May 12, 2014
Contact: Sarah Bufkin, NC NAACP, 404.285.3413 or smbufkin@gmail.com
Cynthia Gordy, Advancement Project, 718.755.4340 or cgordy@advancementproject.org
DURHAM, NC - The NC NAACP went into federal court in Winston-Salem last Friday to get the Court's help in obtaining emails and other documents that shed light on state legislators' real motives for disenfranchising tens of thousands of minorities, youth, senior citizens, women and disabled people with a law most experts believe is the worst voter suppression law passed since Jim Crow.

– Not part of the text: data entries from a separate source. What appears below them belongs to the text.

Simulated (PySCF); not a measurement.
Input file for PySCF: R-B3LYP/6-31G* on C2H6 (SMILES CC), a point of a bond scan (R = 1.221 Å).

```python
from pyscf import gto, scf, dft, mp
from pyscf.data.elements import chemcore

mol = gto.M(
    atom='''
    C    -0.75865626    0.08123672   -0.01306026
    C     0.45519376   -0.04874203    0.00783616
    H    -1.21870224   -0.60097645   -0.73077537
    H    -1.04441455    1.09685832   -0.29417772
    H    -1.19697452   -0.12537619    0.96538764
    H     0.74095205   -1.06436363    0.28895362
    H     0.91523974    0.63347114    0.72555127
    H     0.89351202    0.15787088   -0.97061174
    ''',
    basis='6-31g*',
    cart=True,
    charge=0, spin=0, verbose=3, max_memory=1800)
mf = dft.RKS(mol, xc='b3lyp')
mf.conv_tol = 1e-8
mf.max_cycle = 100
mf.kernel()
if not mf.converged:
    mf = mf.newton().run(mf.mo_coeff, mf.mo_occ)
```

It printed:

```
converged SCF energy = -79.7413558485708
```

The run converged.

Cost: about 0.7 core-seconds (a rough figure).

NAACP lawyers from the Advancement Project and Kirkland Ellis as well as NCCU law professor Irving Joyner and attorney Adam Stein of Chapel Hill argued that Speaker Thom Tillis, Senate Leader Phil Berger, Gov. Pat McCrory and others who promoted the law could not hide behind a blanket claim of legislative immunity. Penda Hair, Co-Director of Advancement Project argued for the NC NAACP. The League of Women Voters - represented by the Southern Coalition for Social Justice - and the United States - represented by the Department of Justice - also argued that the Court should order Tillis, Berger, McCrory and other state officials to turn over the evidence of their motives.
Attorneys for McCrory, Tillis, Berger and their colleagues who promoted the disenfranchising law told the court there might be hundreds of thousands of e-mails involved. In turn, the Court told the packed courtroom it will soon set the dates for live testimony this summer on the NAACP's motion for preliminary injunction, to be filed on May 19. The parties said they expect the Court's decision on the Friday arguments soon.
Rev. Dr. William J. Barber, II, President of the NC NAACP, who was present, commented:
"We believe the Constitution of the United States protects citizens from these attacks on our voting rights. It does not immunize legislators from having to reveal evidence about their real intentions for disenfranchising large portions of the changing electorate in North Carolina. We must remember how Speaker Tillis, Senate Leader Berger and their allies in the General Assembly passed this monster voter suppression law. They decided not to pass it before June 2013 because we would have immediately asked the U.S. Department of Justice to strike it down. They waited until the Supreme Court, by a slim 5-4 decision, ruled the pre-clearance provision of the Voting Rights Act was not needed any more. Then, three days before the end of the legislative session, with scant debate and token public input, they passed it in the midst of a flood of last-minute extremist legislation. Three days. Our legal challenge aims to resurrect how this voter suppression bill was produced. We aim to bring to light their reasons. We want the Court to consider all the available evidence about their intentions. For the Court to make a well-reasoned decision, it must consider the restrictive racial intentions of Tillis and Berger, strongly supported by Gov. McCrory. They want immunity from telling the truth. What are they trying to hide?
"We ask the court to stop the stonewalling. Minorities and other disenfranchised groups rarely have representatives in the backrooms where the real reasons for suppressing our votes are discussed. Let the truth come to daylight. These men are public officials. They are elected by the people of North Carolina and have sworn to legislate for the good of the whole. We have a right to know why they passed this collection of voter suppression policies with each provision designed to shrink the number of voters, not multiply us. Why?"